I have the output from a data submission which is in the form of multiple vector list objects in rda files. Each list object is in a separate rda file and i have nearly 2000 files. I want to merge all the objects into a single object in a single rda file in the fastest way (partly because i may need to repeat this several times). All the rda files are fairly small (~10mb though this will be a compressed size), but it all adds up with the number of files.
Memory isn't a huge problem as am running it on a server with >700GB RAM, My first approach to incrementally load them one by one concatenate with the merged list object and remove the object that was appended went badly due to the time it was going to take (something like 40 days at a best guess). My revised approach is below, but wondering if there is a quicker way to do this given that i may need to repeat the process:
load("data_1.rda")
load("data_2.rda")
load("data_3.rda") ...
load("data_2000.rda")
my.list <- list()
my.list <- c(my.list, data.1, data.2, data.3, ... , data.2000)

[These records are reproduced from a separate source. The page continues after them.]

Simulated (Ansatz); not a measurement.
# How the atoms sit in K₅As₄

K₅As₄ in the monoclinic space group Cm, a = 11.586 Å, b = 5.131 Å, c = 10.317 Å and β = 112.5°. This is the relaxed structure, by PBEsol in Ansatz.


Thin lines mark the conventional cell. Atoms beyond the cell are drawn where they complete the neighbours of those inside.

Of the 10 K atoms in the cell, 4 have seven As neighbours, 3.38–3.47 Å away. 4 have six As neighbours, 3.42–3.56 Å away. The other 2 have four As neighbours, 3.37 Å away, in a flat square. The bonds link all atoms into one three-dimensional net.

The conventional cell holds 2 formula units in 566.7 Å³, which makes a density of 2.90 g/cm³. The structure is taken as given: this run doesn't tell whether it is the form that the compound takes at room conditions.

save(my.list, file="my_list.rda")
And just to add to things i'm getting an error when doing this:
Error: attempt to set index 18446744071562067968/2877912830 in SET_STRING_ELT
It's not a very helpful error message All the rdas load as objects into the environment fine, but when i try and concatenate them that is when I get the error message, and it seems like it is when it gets to a particular point as it doesn't fail immediately. Wasn't sure if it is some sort of limit in the number of concatenations you can do or rogue data, but troubleshooting it it appears to be syntax rather than data related. Have chunked it up into 5 batches and then doing a final concatenation before saving the rda. Have seen other answers for this sort of thing suggesting using rbind, mget, and do.Call or list function - would using any of these functions make it faster and achieve the same thing? Something like this:
my.list <- do.call(rbind, mget(ls(pattern="^data_")))
Thanks